The audit service said Tuesday there was reasonable suspicion of widespread tax evasion by betting companies because of the inadequate coordination between the national betting authority and the tax department.
The findings were included in the service’s audit report of the national betting authority (NBA) that was published on Tuesday.
According to the report, a preliminary comparison of the betting revenues declared to the NBA with those at the tax department showed certain discrepancies.
“These are differences which in certain cases concern millions of euros,” the report said. “The chairwoman of the NBA informed us that possible differences could be due to the fact that some betting companies show their net income in the financial statements, noting that the NBA and the tax department cooperate when necessary to ensure public interest.”
The audit service said the response was not “satisfactory” and it has been proven that the NBA does not provide the tax department with adequate information.
The auditor suggested that the tax commissioner should investigate the matter for the purpose of Imposing taxes and ask the NBA to submit a detailed report with the revenues each year.

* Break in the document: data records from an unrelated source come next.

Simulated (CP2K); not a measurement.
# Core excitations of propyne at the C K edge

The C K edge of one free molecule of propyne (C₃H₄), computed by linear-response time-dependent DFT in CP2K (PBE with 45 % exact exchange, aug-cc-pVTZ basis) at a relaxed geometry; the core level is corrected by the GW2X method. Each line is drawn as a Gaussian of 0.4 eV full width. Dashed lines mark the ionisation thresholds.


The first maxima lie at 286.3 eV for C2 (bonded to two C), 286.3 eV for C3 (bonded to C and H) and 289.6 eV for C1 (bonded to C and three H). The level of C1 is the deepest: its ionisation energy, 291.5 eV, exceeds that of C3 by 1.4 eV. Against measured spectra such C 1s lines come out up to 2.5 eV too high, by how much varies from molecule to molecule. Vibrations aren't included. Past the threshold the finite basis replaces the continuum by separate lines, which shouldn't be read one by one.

Auditors also found that two betting companies with revenues reaching €75m are foreign entities registered at the registrar of companies but not the tax commissioner registry.
Because of this, they filed no tax returns.
Another company, which made missions in 2017, said it was not a tax resident of Cyprus, the report said.
The company says that its HQ is outside the EU although its accounts are audited by a Cypriot company.
The director appears to be a foreign national, according to the auditor, although he has a registered office on the island and “board meetings and company decisions are possibly made in Cyprus.”
The auditor recommended to the tax commissioner to investigate and even if he finds that the company is not a tax resident of Cyprus “we have asked for his comments on whether the company in question ought to be taxed and declare part of its income from bets in Cyprus.”